Liberals face daunting challenge after Aston byelection calamity

The result of Saturday’s Aston byelection is indelible proof that the Liberal Party is being expelled from its heartland in one of Australia’s biggest cities and faces a daunting challenge in making itself relevant to contemporary politics.

Federal Liberal leader Peter Dutton accepted responsibility for leading the first federal opposition in a century to lose a seat to the government in a byelection, but he blamed the loss on the Liberals’ standing in Victoria, which he noted had been in a decline since John Howard won government.

“I think in recent years the Liberal Party has allowed itself to be defined by our opponents, and I think it’s time for us to take that back,” he said. “Stand up for what we believe in, whether it’s trendy or not.”

But it’s obvious voters are not buying the old pitch. Dutton would be better off grasping the nettle and recasting the many Liberal policies that have lost traction with voters, especially among women, younger voters and ethnic communities.

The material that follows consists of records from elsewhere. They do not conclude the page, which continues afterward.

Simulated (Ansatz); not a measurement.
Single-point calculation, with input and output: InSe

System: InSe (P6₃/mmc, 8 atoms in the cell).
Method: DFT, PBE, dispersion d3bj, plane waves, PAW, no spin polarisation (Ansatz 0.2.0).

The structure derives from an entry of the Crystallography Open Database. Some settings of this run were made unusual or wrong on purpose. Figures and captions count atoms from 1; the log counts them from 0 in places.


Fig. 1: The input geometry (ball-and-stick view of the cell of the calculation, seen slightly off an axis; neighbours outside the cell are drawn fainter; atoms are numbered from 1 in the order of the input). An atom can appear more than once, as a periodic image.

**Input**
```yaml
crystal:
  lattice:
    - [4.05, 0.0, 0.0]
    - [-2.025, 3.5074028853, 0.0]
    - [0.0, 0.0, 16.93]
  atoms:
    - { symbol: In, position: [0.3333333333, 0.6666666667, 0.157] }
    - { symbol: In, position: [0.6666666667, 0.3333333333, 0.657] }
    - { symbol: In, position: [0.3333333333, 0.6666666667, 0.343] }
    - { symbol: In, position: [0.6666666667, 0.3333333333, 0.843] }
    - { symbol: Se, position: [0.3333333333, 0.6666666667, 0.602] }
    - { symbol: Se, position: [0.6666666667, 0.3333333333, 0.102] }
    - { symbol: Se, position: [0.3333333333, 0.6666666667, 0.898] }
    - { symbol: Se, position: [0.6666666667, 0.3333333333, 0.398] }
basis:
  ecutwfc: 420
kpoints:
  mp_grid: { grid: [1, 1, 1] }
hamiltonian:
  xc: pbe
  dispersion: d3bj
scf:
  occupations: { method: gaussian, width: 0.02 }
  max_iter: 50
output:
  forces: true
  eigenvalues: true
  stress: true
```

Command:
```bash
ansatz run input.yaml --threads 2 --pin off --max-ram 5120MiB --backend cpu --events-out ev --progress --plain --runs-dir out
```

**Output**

After the federal election rout, Dutton’s patented aggressive negativity was all the Coalition had going for it as Labor reigned supreme. But nearly a year later, that approach is no longer fit for purpose. It backfired last month when he injudiciously declared Aston would be a leadership test between himself and Prime Minister Anthony Albanese.

Indeed it was, but not in the way he hoped. Instead, the result is a big vote of confidence in how admirably the Labor government has conducted itself since its election 11 months ago.

Aston is a stunning setback for the Liberal Party. Once, when Robert Menzies’ values held sway in the party, Victoria was considered the jewel in the Liberal crown, and the philosophy prospered down decades of Australian state and federal politics.

But more recent leaders turned from ideals to pragmatism, and, urged by elements of the media, the party moved to the right. Eventual disenchantment with such hardline politics has handed Labor power in all mainland state parliaments and, with the Aston loss, reduced the Liberals to just two federal seats in Melbourne, a city on the verge of becoming the nation’s most populous by 2032.

Labor’s Mary Doyle has won Aston, a mortgage-belt seat where families are feeling the economic pinch, on her second tilt. Her victory also shakes the Liberals’ cornerstone claim of voter trust in their economic management.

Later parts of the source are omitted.